May 24th, 2008 at 05:31 am

I often wonder if it would be cheaper if I didn't work or only worked part-time.

Why, you ask? The associated costs of full time employment is getting more and more expensive. Outside the big ticket items, such as income tax (I read somewhere that most people work from Jan to May only to pay Uncle Sam), smaller items are suddenly not so small anymore.

For example, I thought I'd get a head start and run all my errands on Friday so I can fully enjoy the upcoming three day weekend. It was an expensive day. Here's a breakdown:

- Metro North train pass for June = $290
(station parking is an additional $120 -- I could get the monthly park pass, but there's a long waiting list and I'm still waiting)

- Drycleaning (9 items) = $50 (and that's with the 20% pre-paid discount...and no, the items were the usual stuff - shirts and slacks...and no, it was not for expedited service either)

- Groceries = $50 (I pack my lunch so I don't have to pay the NYC deli prices). Yes, the items were mostly on sale...and yes, I actually had the sense to cut and use manufacturer's coupons

- Did I mention gas? But since I just filled up two days ago for $50 (see earlier entry), I should be ok for the next two weeks

I know that working brings many other benefits, but I wonder if I can get same by working less or working from home....

7 Responses to “A case for not working?”

  1. Carolina Bound Says:

    Going from working to not working is a big pscyhological change, as well as financial. Be sure you're ready before you jump!

  2. luxlivingfrugalis Says:

    What kind of pension benefits are you accruing?

    And, can you afford to not work?

  3. thriftorama Says:

    I believe Bankrate.com has a calculator to help you figure out exactly how much your second income actually nets you after expenses and taxes. I used and discovered I was working all year only to REDUCE my family's net income by $1,000 due to a higher tax rate. As you probably guess, now work part time from home!

  4. Thrifty Ray Says:

    I made that leap a few years ago. But I had planned for it for a couple of years and had to do some heavy duty shifting to afford it (like refi the house and pay everything else off)...which worked for me but I am not recommending it to others unless they really think it through...
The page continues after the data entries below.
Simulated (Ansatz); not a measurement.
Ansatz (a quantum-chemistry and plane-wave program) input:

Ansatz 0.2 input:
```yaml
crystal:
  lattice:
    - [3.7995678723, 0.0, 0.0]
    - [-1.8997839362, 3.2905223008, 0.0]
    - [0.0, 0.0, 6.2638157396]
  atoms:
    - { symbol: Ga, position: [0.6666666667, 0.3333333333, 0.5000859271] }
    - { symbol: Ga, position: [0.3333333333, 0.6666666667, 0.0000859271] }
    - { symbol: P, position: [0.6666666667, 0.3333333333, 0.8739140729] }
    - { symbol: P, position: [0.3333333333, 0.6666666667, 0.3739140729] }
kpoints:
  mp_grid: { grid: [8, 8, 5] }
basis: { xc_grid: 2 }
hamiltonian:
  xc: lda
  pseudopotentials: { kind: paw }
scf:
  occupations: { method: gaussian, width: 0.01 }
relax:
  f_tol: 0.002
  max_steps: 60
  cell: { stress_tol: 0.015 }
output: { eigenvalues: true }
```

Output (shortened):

    I sstayed home for 2 years and took care of my parents (my dad passed away this year and I am eternally grateful that I took that time off) and I helped my kids start a business, which is very successful now.

    Then, I went back to work. Refreshed, revigorated and in a position I absolutely love.

    Staying home those two years was a wonderful decsion for me...but everyone is different. It definately was a psychological shift..but I really preferred pulling my grandson in a wagon to sitting in a board room while I did it...now I am very content being back at work.

    While setting up the kids business, it took alot of discipline to stay focused. I worked inbetween loads of laundry and had to ignore vaccumming and other household things while I worked.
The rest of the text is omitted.